My card from lux from a few years ago:-)

Sometimes in life things can get camouflaged among the haze of routine. It is hard to appreciate what we have in life as it is often taken for granted. Gratitude and appreciation for what we have in our lives are difficult values to practice sometimes. It's easier focusing on the negatives and especially on what we don't have. I wish this could be better, or that could be better. I wish I could have this. Why are things like this? Can it change? What can I do to create the change? Hello, how about appreciating what we have?
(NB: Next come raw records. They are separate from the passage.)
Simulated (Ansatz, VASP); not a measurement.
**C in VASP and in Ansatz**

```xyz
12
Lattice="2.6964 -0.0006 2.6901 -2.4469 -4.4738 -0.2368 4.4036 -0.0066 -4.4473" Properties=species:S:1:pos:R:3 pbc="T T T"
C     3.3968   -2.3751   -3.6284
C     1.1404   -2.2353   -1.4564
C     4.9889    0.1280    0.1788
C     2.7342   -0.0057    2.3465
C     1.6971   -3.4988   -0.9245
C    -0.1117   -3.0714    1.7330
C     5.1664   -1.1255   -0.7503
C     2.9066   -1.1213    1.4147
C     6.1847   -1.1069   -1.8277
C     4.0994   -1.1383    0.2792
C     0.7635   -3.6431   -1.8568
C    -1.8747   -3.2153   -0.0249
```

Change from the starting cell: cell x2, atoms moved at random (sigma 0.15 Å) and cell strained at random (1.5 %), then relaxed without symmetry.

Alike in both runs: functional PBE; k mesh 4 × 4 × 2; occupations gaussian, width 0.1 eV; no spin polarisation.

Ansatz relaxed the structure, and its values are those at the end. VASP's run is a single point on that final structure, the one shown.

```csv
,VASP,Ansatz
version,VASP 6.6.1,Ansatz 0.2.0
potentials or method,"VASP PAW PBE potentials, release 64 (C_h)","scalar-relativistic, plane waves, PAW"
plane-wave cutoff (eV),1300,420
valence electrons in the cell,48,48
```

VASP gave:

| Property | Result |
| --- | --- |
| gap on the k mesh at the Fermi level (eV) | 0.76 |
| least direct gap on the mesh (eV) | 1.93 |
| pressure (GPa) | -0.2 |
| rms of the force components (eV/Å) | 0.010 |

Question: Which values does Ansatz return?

Sometimes we have more than we realise and then we look around and see that there are people less fortunate than ourselves. Life is again much more than materialistic gains. It's the small things in life that count especially the connections which we make from day to day and the love and people we have around us that make us who we are today. I am ever grateful to all those who have been there during the difficult times. I always felt that sharing my happiness is something I share more easily with those who allow me to also share my sadness. I just think it just makes more sense. Those who have been there through my hard times are the ones I feel grateful to have in my life. In this journey of life happiness comes hand in hand with sadness. I feel that one does not coexist without the other. It is through sadness that we learn to be more grateful for what we have and learn life's greatest lessons.

I guess we all have a mix of feelings and we all react differently to different situations having our own unique response. This again makes things more challenging as we have grown with different values and have our own hierarchy for a set of core values. What I mean by this is we all live the way we want and in this way have created our own life path with the values we treasure most. We probably get along more with those who share similar values to us too.


I guess it's not that important to be understood. We can't understand everyone but we can try to. I guess it's more important to focus on the positives. Positive vibes and energy create space for the same as there is often a reflection of vibes in the universe. The universe is a powerful one and when we have full faith in it, it holds you and carries you to where you need to go. I love adventure and change as it allows one to grow. I believe when we put faith and effort in something and have a pure heart with good intentions the universe helps us succeed.

Life is full of judgements but the truth is what we see is not what we always get. Furthermore , its hard not to judge sometimes for anyone, as when our values do not sync we start judging naturally. Sometimes its better to just be. Similarly social media can portray a different face. Life can be challenging sometimes and most of us do not portray that face but have another face, the brave face in front.


Sometimes or maybe always the brave souls cry behind closed doors or hold it in. Crying is ok. It's ok to feel sadness as well as happiness. I think what annoys me is when people get annoyed with me when I share my feelings of sadness in particular. Be it sadness or happiness they both teach us lessons and are interrelated. However it is important to not get too hooked up into happiness nor sadness but to be complacent. I think for the first time in 2019, I felt the combo of a 50\50 split and it was so hard. I was happy but I was also sad.

I feel that by sharing how I feel empowers others to be more open and again it is about breaking the stigma. We want the stigma of all issues around the world to be less judged. Should we really care about being judged? Sometimes with the society we live in certain pressures seem threefold. We should talk things through more and be open about how we feel. This is sometimes easier said than done. We should not care what others think and live life the way we feel is right and what is true to our self. Thank you to all of you have consistently supported me with my blogs since 2018.


I feel that my happiness will forever be linked to sadness since losing Kannan for me. Every hardship , every victory, has a link deep to Kannan. I miss Kannan a lot. I have felt him around recently especially when in a heightened sense of awareness or when chanting in prayer. It had been a while but then I felt Kannan around so strongly. I knew it was you Kannan. Thank you for being there for me with me all the way everyday. This year Kannan would have turned 30 being a 1990 baby born October 9th. July this year would be 10 years since Kannan took his own life. Time has gone so fast. I feel I have grown most in the last 10 years of my life.

Wishing everyone a happy healthy new year! Don't take life for granted and appreciate each and every day you have with all your loved ones.